Rationality and overriding human preferences: a combined model
post by Stuart Armstrong 637 days ago | discuss

A putative new idea for AI control; index here.

Previously, I presented a model in which a “rationality module” (now renamed rationality planning algorithm, or planner) kept track of two things: how well a human was maximising their actual reward, and whether their preferences had been overridden by AI action.

The second didn’t integrate well into the first, and was tracked by a clunky extra Boolean. Since the two didn’t fit together, I was going to separate the two concepts, especially since the Boolean felt a bit too… Boolean, not allowing for grading. But then I realised that they actually fit together completely naturally, without the need for arbitrary Booleans or other tricks.

# Feast or heroin famine

Consider the situation detailed in the following figure. An AI has the opportunity to surreptitiously inject someone with heroin ($$I$$) or not do so ($$\neg I$$). If it doesn’t, the human will choose to enjoy a massive feast ($$F$$); if it does, the human will instead choose more heroin ($$H$$).

So the human policy is given by $$\pi(I)=H, \pi(\neg I)=F$$. The human rationality and reward are given by a pair $$(p,R)$$, where $$R$$ is the human reward and $$m$$ measures their rationality - how closely their actions conform with their reward.

The planner $$m$$ can be seen as a map from rewards to policies (or, since policies are maps from histories to actions, p can be seen as mapping histories and rewards to actions). The pair $$(p,R)$$ are said to be compatible if $$p(R)=\pi$$, the human policy.
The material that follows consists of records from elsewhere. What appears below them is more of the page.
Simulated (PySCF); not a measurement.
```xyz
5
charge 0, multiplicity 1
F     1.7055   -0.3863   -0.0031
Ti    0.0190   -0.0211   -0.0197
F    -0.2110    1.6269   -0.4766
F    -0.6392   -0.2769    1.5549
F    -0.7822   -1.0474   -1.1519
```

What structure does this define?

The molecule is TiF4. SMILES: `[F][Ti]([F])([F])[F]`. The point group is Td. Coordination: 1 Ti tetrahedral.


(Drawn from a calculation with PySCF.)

There are three natural $$R$$s to consider here: $$R_p$$, a generic pleasure. Next, $$R_e$$, the ‘enjoyment’ reward, where enjoyment is pleasure endorsed as ‘genuine’ by common judgement. Assume that $$R_p(H)=1$$, $$R_p(F)=1/3$$, $$R_e(F)=1/2$$, and $$R_e(H)=0$$. Finally, there is the twisted reward $$R_t$$, which is $$R_p$$ conditional on $$I$$ and $$R_e$$ otherwise.

There are two natural $$p$$s: $$p_r$$, the fully rational planner. And $$p_f$$, the planner that is fully rational conditional on $$I$$, but always maps to $$H$$ if $$I$$ is chosen: $$p_f(R)(I)=H$$, for all $$R$$.

The pair $$p_r(R_e)$$ is not compatible with $$\pi$$: it predicts that the human would take action $$F$$ following $$I$$ (feast following injection). The reward $$R_p$$ is compatible with neither $$m$$: it predicts $$H$$ following $$\neg I$$ (heroin following no injection).

The other three pairs are compatible: $$p_r(R_t)$$, $$p_f(R_t)$$, and $$p_f(R_e)$$ all give the correct policy $$\pi$$.

# Overriding rewards and regret

This leads to a definition of when the AI is overriding human rewards. Given a pair $$(p,R)$$, with $$p(R)=\pi$$, an AI’s action $$A$$ overrides the human reward if $$\pi|A$$ is poorly optimised for maximising $$R$$. If $$V^\pi(R|A)$$ is the expected reward (according to $$R$$) of the actual human policy, and $$V^*(R|A)$$ is the expected reward (according to $$R$$) of the human following the ideal policy for maximising $$R$$, then a measure of how much the AI is overriding rewards is the regret:

$$V^*(R|A)-V^\pi(R|A)$$.

One might object that this isn’t the AI overriding the reward, but reducing human rationality. But these two facets are related: $$\pi|A$$ is poorly fitted for maximising $$R$$, but there’s certainly another reward $$R’$$ which $$\pi|A$$ is better suited to maximise. So the AI is forcing the human into maximising a different reward.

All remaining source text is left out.